When it comes to social networking, Facebook needs no introduction! More than 10 billion status updates! Does that figure surprise you? Not me! Of course, more than 10 billion… much much more! After all, Facebook statuses can range from quotes to life lessons, to movie reviews, to whatever hell you are up to in whichever part of the world. Ugghh… do I look like am sick of these? Then lemme tell you a trade secret… I’ve spent quite an unhealthy (read huge) time, on reading Facebook statuses.
And so, here are the hidden meanings behind some of the statuses. Remember, “everything is never as it seems”!
Status no. 1
I love my bf so much! He is just the best thing that ever happened to me. You make me feel like the luckiest girl baby. Lubbb yu. Muah!
Translation: Get jealous people. I want you to think my boyfriend is the best, even if he is a moron and I’ll kill him if he didn’t like this status of mine! Also, I am dumb, and I don’t know how to spell!
Status no. 2
I mmmmm ssooooooooo DRRRUUUNNK right now! Lol!
Translation: I had two shots of vodka! And I want you to know that am drunk, which you might have ignored if I hadn’t written it in CAPS! Gotcha!
Status no. 3
Yay! It’s my birthday tomorrow!
Translation: Please wish me tomorrow. Your wishes are responsible for validating my existence. Puuuhhhlllleeeeez!
Status no. 4
Uggghh! I hate my life! Why does it happen with me, always!
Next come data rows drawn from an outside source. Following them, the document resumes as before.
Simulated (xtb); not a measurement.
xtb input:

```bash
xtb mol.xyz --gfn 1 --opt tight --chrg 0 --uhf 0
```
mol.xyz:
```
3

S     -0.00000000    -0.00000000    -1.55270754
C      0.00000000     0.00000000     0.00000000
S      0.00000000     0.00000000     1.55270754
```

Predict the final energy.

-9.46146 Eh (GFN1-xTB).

Translation: Attention! I crave for it!
Status no. 5
If you believe in god/ Allah/ Jesus/ Sunny Leone/ monster/alien.. blah blah blah.. you are wrong and I am right!
Translation: I want argument baby! Got nothing better to do today. Come on! Gimme more, bitch!
Status no. 6
Putting up famous quotes as status.
Translation: I am a brainy guy/ girl! Period!
Status no. 7
Putting up a copy paste status.
Translation: I know you’ve seen this a hundred times on the internet, but I think you must see it one more time. Also, I’ve got the imagination of a dead rock, if rocks could actually die!
Status no. 8
In life………………………….other people……….learn…………………be happy……………………….care……………………………..god is there… blah blah blah!
Translation: Philosophy dude! Here’s a mature person sitting right in front of the screen and updating status, coz that’s just what mature people do!
Status no. 9
Am sick of caring too much……blah blah…. live my life…independent strong.!
Translation: I got dumped! And this is how I am gonna relieve my frustration. Deal with it!
Status no. 10
I AM SO SICK OF ALL THE DRAMA!
Translation: Not at all! I love drama. Gimme more… maybe that can fix my caps lock!
Status no. 11
Putting up lyrics of a song as status.
Translation: Nothing! I was just humming the song and the genius idea struck me, that the lyrics make a great recipe for facebook likes! He he!
Status no. 12
The countdown has begun…. so excited! Yippie!
Translation: Keep guessing. I like to keep my things mysterious. Also I have a more interesting life, coz am …umm… you know… excited!
Status no. 13
That mean bitch…blah blah…never a good friend….don’t trust……….go die!
Translation: Confronting the bitch I have trouble with is not my style, so am gonna publicly broadcast my problems to people who don’t know about the problem, and who don’t give a damn about the problem. Coz am just that cool!
Status no. 14
Check out this video I made and like it on YouTube. Here’s the link http://www.coolguyramavatarsingh.//yoyohoneysinghrap.-0hjdhjkuy8.
Translation: You’ll hate yourself for the rest of your life, if you click on this link!
Status no. 15
Eating pizza! <3 <3 <3 <3
Translation: Care about my dietary issues! Also, I know how to make hearts… woooo hooo!